The references to USB sockets and most types of SMPSUs associated with networking etc seems to be a red herring, as they must provide electrical separation between the AC input and DC output. Therefore, they are no more likely to inject a DC current into the circuit conductors that would saturate and disable a type AC RCD, than any other electronic load. On an SELV supply, there would have to be an input-output fault (nasty, possibly live iPhone!) as well as a fault to earth from the other side of the DC supply, and the unit would still have to carry on functioning to produce the offending DC. Possible, but in practice the whole thing would likely blow to smithereens and no longer generate DC. The input rectifier of an SMPSU can produce a DC load if one side of the non-separated DC bus leaks to earth and one leg of the bridge blows out (or it's half-wave), but this should not result in shock because the electrical separation remains, so it doesn't rely on the RCD for protection. It could disable the RCD from protecting against other faults, but again the 99% likely result is that the bridge will simply short out completely and blow the internal fuse / circuit OCPD, leaving the RCD to function normally.
Phase-angle controlled loads are more likely to have a DC component in their supply current and there were, maybe still are, appliances that deliberately produce one. For example, hairdryers with two heat settings that use a diode to halve the element mean current, draw their entire load as DC on low heat. Does this prevent operation of a traditional type AC RCD? I would think it probably does, without there even being a fault. I would actually like to try this (anyone care to do it?) Put a half-wave low heat thingy on a type AC and run a normal RCD test?
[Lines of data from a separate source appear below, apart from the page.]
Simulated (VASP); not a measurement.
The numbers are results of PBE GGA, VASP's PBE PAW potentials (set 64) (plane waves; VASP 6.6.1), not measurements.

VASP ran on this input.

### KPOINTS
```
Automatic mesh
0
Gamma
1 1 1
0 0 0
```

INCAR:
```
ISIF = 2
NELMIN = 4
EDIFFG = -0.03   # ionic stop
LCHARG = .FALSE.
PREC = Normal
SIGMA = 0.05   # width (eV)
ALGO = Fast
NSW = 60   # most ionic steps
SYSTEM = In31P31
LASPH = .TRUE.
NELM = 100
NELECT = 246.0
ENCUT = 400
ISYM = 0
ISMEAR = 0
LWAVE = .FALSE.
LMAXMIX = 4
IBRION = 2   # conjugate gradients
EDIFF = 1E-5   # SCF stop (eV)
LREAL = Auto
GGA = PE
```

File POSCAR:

I'm familiar with RCD selection on the basis of DC and HF load current components from theatrical and machine installations. Large lighting dimmers can produce a significant DC component in their supply current, especially in the event of an output device fault leading to half-wave loads of many amps. For these, a type A may provide adequate protection, but for a device that can fault from the DC buss of a non-separated bridge rectified mains supply, e.g. an inverter, the smooth-DC sensitivity of a type B is needed.
In summary, yes, food for thought if you're not familiar with DC-sensitivity of RCDs, but I am not fully in agreement with some of the comments.